Interestingly there was no mention at all of housing in the Chancellor’s statement. While this was greeted with relief by some who feared further punitive measures on housing increasing, and the sector continuing to be treated as a political football, it was also a missed opportunity to cut the three percent surcharge for second homes and to slash stamp duty.
Opening his statement, the Chancellor announced improved growth forecasts for the UK economy to 2%, while borrowing was cut to GBP51.7bn in 2016-17.
New measures included in the budget have been seen as a raid on the Conservative heartland, as the government proposed to raise National Insurance for the self-employed from 9% to 11% by 2019, in a bid to raise an estimated GBP4.6 billion.
The National Insurance hike was by far the most controversial measure in the budget as it is not only a tax on what is seen as core Tory supporters – the likes of self-employed accountants, but also builders and other day labourers, as well as an abandonment of a key election pledge. David Cameron made the promise in 2015 not to raise National Insurance rates, and even used it as a means of goading his opponent, Ed Milliband, when he detected his rival’s hesitation to follow suit.
Hammond explained the decision for the hike as a means of addressing a multibillion pound shortfall in National Insurance, as more and more workers across the country continue to make the switch to being self-employed. “The lower National Insurance paid by the self-employed is forecast to cost our public finances over GBP5 billion this year alone. That is not fair to the 85% of workers who are employees,” commented the Chancellor in his statement to the House.
A cut in business rates across the board means that firms will now save GBP435 million annually. Funding will be put aside for a further 110 new free schools on top of the existing 500, including new specialist maths schools, meanwhile GBP270m will be made available for maintenance of existing schools.
The Scottish government is set to benefit from a GBP350 million funding boost as a result of measures announced in the budget, while a review was announced into North Sea taxation, which is expected to give causes for relief for oil and gas exploration and servicing companies. The Welsh government will receive GBP200 million and the Northern Ireland Executive is on track to receive almost GBP120 million.

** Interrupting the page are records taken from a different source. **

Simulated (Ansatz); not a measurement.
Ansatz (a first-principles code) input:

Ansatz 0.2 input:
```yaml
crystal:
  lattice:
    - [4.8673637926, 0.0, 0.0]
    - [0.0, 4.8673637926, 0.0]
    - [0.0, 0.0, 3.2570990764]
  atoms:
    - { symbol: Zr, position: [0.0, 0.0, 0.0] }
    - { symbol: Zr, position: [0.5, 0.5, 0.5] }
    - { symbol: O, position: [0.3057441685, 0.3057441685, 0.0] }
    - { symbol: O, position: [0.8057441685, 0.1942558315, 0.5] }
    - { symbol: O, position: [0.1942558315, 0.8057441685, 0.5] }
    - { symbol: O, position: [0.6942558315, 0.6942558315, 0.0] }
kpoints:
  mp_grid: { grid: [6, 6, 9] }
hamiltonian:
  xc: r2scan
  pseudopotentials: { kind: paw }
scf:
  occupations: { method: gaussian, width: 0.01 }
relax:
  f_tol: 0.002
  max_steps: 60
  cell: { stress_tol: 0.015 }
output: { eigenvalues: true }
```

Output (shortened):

The economic projections contained in the statement were almost all cause for cheer, and the portents of doom forecast by the Remain voters in the run up to the EU referendum all seem a distant memory, according to the chancellor. The economy grew at the second-fastest rate in the G7 after Germany (and there has even been commentary that this was only down to the UK having more bank holidays in the preceding year). Unemployment has fallen by a marginal degree – down 7,000 to 1.6 million between October and November. Government borrowing in this fiscal year is expected to fall GBP51.7 billion, lower than the GBP55.5 billion forecast in pre-Brexit vote projections.
So, what does this mean for the UK’s housing market? As mentioned before, in a highly unusual move, the housing market was not mentioned at all. As a result, the market is expected to continue in its current state – a supply/demand imbalance which is likely to continue, gradually increasing prices. Stamp duty remains in its current state, tempering the rate of any rise, but helping to prevent any bubbles forming. Further commitment to spreading funding around the country, with recommitments to the Northern Powerhouse and Midlands Engine strategies also mean that funds are expected to continue to flow to cities such as Manchester and Liverpool, catalyzed by government spending. Above all the economy continues to look attractive and will provide underlying strength to the property market.
A solid, if unspectacular budget, which should maintain the kind of stability the government needs if it is to negotiate a clean break from Europe and keep the economy healthy.